Hundreds of thousands of people are expected to attend a St. Louis-area church Sunday to celebrate Easter, filling more pews than normal in the process.
With regular church attendance on the decline nationwide, St. Louis priests and pastors say knowing more people will hear their Easter message gives added importance to the words they share.
“With the climate today, people working on Sundays, that seems to be the one Sunday they tend to focus (and) go to church, or family members that don’t go to church go to church with their families,” said Bishop Larry Jones of Greater Grace Church in Ferguson. “Easter is the one day we have that allows us to be able to share a message with a larger group of people, but we want to share that message every day and every week so people can really build a hope back in Christ,”
About 600 people attend the apostolic church on an average Sunday, but Jones said Greater Grace sees as many as 50 percent more on Easter.
All Saints Catholic Church in St. Peters expects about 1500 people this Easter, about 500 more than average.

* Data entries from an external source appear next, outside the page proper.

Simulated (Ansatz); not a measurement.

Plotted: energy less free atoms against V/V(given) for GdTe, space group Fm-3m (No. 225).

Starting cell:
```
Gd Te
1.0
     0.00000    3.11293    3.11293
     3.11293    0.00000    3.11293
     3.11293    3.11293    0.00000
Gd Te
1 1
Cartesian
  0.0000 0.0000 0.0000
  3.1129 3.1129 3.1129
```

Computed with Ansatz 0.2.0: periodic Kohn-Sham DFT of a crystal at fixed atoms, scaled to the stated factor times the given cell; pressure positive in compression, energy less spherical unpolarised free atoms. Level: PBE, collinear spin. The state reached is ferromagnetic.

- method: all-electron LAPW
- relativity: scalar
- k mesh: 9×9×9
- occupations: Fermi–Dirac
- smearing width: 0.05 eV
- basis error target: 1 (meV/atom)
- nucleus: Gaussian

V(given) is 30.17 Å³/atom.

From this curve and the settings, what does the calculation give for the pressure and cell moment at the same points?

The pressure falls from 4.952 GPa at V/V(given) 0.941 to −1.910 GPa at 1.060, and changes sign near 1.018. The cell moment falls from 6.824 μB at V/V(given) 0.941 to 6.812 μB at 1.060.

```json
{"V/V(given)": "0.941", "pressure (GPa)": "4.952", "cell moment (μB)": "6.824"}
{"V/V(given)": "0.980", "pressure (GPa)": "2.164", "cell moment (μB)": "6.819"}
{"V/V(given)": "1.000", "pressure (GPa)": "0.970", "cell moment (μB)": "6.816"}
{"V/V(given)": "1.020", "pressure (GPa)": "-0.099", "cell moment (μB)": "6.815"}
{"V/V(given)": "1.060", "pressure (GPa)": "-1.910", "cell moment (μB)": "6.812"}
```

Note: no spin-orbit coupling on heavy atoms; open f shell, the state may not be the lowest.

“I always try to craft a message that would involve welcoming people because I think every weekend there’s somebody there who’s never been there before or doesn’t feel comfortable in church,” said All Saints’ pastor, Father Don Wester. “But there’s just more people so I try to make the welcome a little bit more clear and precise so they know that they’re certainly welcome in that place and then I try to craft a message that would be for all us, so whether you’re just there for the first time or there every week it’s part of the resurrection message that would have something to do with all of us.”
The Word at Shaw, a six-year-old United Methodist church plant in south St. Louis also sees a big bump in attendance on Easter, as does Concordia Lutheran Church in Kirkwood.
The Word at Shaw focuses on outreach to people who didn’t grow up in church or who stopped going to church, so Pastor Keith Scarborough tries to keep his message simple even on Sundays that don’t have as many visitors as Easter.
“If I speak words that are church words then I try to explain them. You know, I don’t take ‘righteousness’ for granted. Like, I need to explain what righteousness is because that’s a church word. Same with grace. Same with what do we mean when we say ‘He rose?’ What is that? Why is that so important and what does that mean to us today?” said Scarborough.
For Concordia Pastor Scott Seidler, Easter is a chance to speak to people who may not have heard a sermon in a while.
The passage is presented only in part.